3 August 2012
Public Opinion and Public Policy
A fundamental principle of democratic government is that policy will be a function of opinion. There are accordingly large and growing bodies of literature focused on whether and the extent to which there is an opinion-policy connection. Do governments respond to, and do policies reflect, public opinion? Does the public respond to changes in policy? These are critical questions for those interested in the structure and value of public opinion, and in the nature and quality of representative democracy as well.

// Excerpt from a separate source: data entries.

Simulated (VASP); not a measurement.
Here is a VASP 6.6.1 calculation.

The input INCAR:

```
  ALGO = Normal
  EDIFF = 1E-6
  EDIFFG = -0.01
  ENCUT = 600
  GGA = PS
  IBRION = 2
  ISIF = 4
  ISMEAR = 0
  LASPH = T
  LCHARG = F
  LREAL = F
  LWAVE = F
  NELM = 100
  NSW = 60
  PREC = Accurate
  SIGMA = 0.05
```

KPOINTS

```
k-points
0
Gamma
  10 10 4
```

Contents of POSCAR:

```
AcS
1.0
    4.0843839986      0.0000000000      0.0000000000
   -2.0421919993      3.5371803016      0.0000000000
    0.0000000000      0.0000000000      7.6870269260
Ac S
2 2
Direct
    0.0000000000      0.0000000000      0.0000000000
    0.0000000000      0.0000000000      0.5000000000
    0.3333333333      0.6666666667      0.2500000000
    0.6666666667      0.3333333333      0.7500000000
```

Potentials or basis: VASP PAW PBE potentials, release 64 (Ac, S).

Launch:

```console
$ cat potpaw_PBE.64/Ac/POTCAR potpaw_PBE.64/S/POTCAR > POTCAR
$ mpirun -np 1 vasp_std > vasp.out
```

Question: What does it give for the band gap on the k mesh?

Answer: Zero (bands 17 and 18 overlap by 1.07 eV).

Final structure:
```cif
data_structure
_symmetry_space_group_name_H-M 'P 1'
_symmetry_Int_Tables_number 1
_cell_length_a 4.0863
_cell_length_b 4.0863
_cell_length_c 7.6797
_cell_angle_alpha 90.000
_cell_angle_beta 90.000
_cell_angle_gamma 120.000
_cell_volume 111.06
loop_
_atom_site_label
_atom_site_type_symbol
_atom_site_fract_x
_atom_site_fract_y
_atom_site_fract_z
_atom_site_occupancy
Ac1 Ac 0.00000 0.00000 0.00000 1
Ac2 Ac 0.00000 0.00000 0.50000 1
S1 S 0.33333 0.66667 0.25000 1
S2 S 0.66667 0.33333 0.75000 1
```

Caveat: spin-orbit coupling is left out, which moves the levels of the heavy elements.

This course focuses on the reciprocal links between public opinion and public policy. The ten lectures fall into four themes: (1) we review normative and empirical political theory dealing with the role of public opinion in representative democracy; (2) we explore different approaches to empirically connecting public opinion to legislative behavior and/or policy outcomes; (3) we examine the extent to which public opinion is responsive and well-informed; (4) we review two of the (many) ways in which the strength of opinion-policy links may vary — across political institutions, and across individuals with varying levels of income. In a final class, students (as well as the instructor) have the option of presenting a research proposal for discussion by the class.
The course is intended to provide students with some of the critical tools — both theoretical and empirical — to understand and engage in research on public opinion and policy.
Associate Professor Stuart N. Soroka
PhD students, postgraduate students
To provide PhD research training at the highest level.
NOK 3200: The tuition fee cover parts of the required reading material, lunch every course day, as well as some social arrangements.